R.E.M. had been a part of my musical world since I graduated high school in 1980, yet their demise was clearly a non-event in my life. I hadn’t listened to any new music by them in years; while I still enjoy Chronic Town and Murmur, after that they seemed to be more obvious, less mysterious. But their breakup made me realize something about myself, and the world around me.
They came along when I, and most of my generation were shrugging off the ways of adolescence and the enforced conformity of high school and going out in the world. No longer would we be riding in the same cars to the same parties with the same friends listening to either Pink Floyd’s The Wall or the vapid Hotel California by The Eagles. For us, facing life on our own via college or work, meant discovery and the shock of something new. To some this was a heady sensation. I remember discovering a new band every week, from punk to blues to country. I recall hearing Texas Flood by Stevie Ray Vaughan and early Jason and the Nashville Scorchers during one month in the early ’80s- and remember, at the time, no one played the blues and certainly didn’t combine Hank Williams and AC/DC the way the Scorchers did. It was grand. About the same time I drove my roommates crazy with a pair of singles- “Too Drunk To Fuck” by the Dead Kennedys and “Love Will Tear Us Apart” by Joy Division. To most of them music was a mindless supplement to whatever else you were doing, and it certainly wasn’t supposed to be as grating and angry as punk.
For those people, R.E.M. was perfect. While they didn’t sound like what you had just spend five years in high school listening to, you could still dance to them, and since Michael Stipe’s lyrics were impossible to fathom, you could safely ignore them. Couldn’t do that listening to Johnny Rotten’s acerbic “Anarchy in the UK”- I am an anti-Christ– or Black Flag. But for 20-somethings in a brave new world- even if that meant the community college down the road- R.E.M. was the soundtrack. And by the reaction that their breakup garnered in the online community, you’d think the last 25 years didn’t happen and “Don’t Go Back To Rockville” had just been released.

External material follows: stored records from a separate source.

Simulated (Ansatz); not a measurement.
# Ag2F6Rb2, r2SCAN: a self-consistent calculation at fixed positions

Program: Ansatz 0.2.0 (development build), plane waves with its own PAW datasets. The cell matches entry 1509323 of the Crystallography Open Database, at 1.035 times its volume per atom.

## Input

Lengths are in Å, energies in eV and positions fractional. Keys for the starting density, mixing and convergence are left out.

When I read “R.E.M.: America’s Greatest Band” in The Atlantic, it gave me pause. To me, R.E.M. had long since faded into the past, kept on a shelf along with Led Zeppelin or Aerosmith; i.e., music that once meant something to me at one time, but that time was past. I wasn’t the same person, and I had no desire to be that person again. But for some, R.E.M. reminds them of a charmed time in their lives when they were young, with the world in front of them. And not the world of mindless work and foreclosed houses, but rather a perhaps the last time you thought of yourself as able to do anything, the skies the limit. After a few margaritas and a spin of “Stand!” these people are able to escape back to a more hopeful time, free of the challenges of adulthood. Some people on Facebook remarked that the breakup meant “The 80s just died“- and for them, it probably has. To spend your life looking backwards at what used to be seems to me a life just waiting out the years, with no joy left to anticipate. And to me, that is inexcusable. I relish the thought of a lifetime yet to come, with new books to read, new musical journeys to follow. It’s what makes life worth doing. I don’t chide my friends for their nostalgia, but I don’t look at life that way. To each his own, I suppose.
And anyway, R.E.M. as America’s greatest band? Good grief, that’s silly. That would be Pere Ubu.